Cross the Water Blues: African America Music in Europe
Edited by Neil A. Wynn
University of Mississippi Press
From the late Nineteenth Century European tours of the Fisk Jubilee Singers to the 1960’s British Blues Revival tours, African American musicians have often found receptive audiences across the Atlantic. In response to the centennial celebration of W.C. Handy’s first blues publication, particularly Mike Figgis’s examination of the British Blues tradition for Martin Scorsese’s PBS special, an academic conference examining the phenomenon of African American music in Europe was organized by the University of Gloucestershire and the European Blues Association. Many of the resulting papers have now been revised, collected, and published in Cross the Water Blues.
As is to be expected in anthologies, not every contribution offers the same level of insight. However, there are several valuable papers which challenge the notion of an entirely enlightened European embrace of the music. Both Iris Schmeisser writing on Josephine Baker in France and Catherine Parsonage discussing jazz in England identify a similar dichotomy. The French and English were attracted to this music both as an expression of urban modernism and to satisfy an exotic fetish for the music’s perceived primitive African roots. Parsonage writes: “Jazz encapsulates musically the metaphor of the ‘urban jungle,’ as its modernity was expressed through its perceived ‘primitive’ rhythmic qualities.” (p. 92)
One of the more valuable pieces comes from Rainer E. Lotz, whose “Black Music Prior to the First World War,” performs some impressive musical archeology, tracking down details on now obscure musicians who were able to carve out impressive careers on the Continent. Citing many archaic cylinder recordings, Lotz concludes: “African American musicians were among the pioneers of recorded music not only in the United States, but also in Europe.” (p. 81)

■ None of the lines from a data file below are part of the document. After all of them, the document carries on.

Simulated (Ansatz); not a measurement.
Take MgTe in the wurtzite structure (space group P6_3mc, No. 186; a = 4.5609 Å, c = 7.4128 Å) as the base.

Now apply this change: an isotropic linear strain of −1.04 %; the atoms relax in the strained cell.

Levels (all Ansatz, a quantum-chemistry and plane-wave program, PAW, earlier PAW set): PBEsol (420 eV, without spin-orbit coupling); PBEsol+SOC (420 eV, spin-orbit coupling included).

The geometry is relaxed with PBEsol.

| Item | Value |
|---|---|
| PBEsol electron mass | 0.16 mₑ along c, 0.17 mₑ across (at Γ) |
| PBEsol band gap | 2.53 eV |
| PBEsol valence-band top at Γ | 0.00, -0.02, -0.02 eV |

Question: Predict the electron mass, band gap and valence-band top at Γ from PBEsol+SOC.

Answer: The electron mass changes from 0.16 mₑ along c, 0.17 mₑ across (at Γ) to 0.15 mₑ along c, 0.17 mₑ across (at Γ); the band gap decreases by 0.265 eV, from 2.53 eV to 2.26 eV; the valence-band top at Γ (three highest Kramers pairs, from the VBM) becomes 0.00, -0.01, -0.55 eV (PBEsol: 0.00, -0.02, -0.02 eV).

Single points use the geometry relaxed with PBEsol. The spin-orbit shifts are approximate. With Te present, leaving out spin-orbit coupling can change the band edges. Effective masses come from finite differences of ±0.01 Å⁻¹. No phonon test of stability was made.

Probably the weakest selection was Sean Creighton’s hero-worshipping love letter to Paul Robeson. Glossing Robeson’s loyalty to a Stalinist Soviet Union, Creighton is frankly deceptive when he describes Robeson’s ideology as: “a non-violent crusade for freedom.” (p. 139) As the Hoover Institution's Arnold Beichman catalogues in the Washington Times (article reprinted within comment 47), Robeson sided with the Soviet invaders over the Hungarian people in 1956, defended the Hitler-Stalin Pact, and endorsed the show trials of the Great Terror. Regardless of what you think of Robeson’s ideology, non-violent hardly seems an apt description.
Excepting Creighton’s dubious contribution, Cross the Water is a largely informative volume. As well-mined as the British blues-rock movement might be, Rupert Till finds fresh insight, particularly in his examination of the blues roots of (and litigation against) Led Zeppelin. Many contributors, like Lotz display a laudable enthusiasm for their subjects, while remaining instructive in their papers. Although it is all too easy to believe some of the collected pieces began life at an academic conference, there is much here for music scholars to absorb and debate.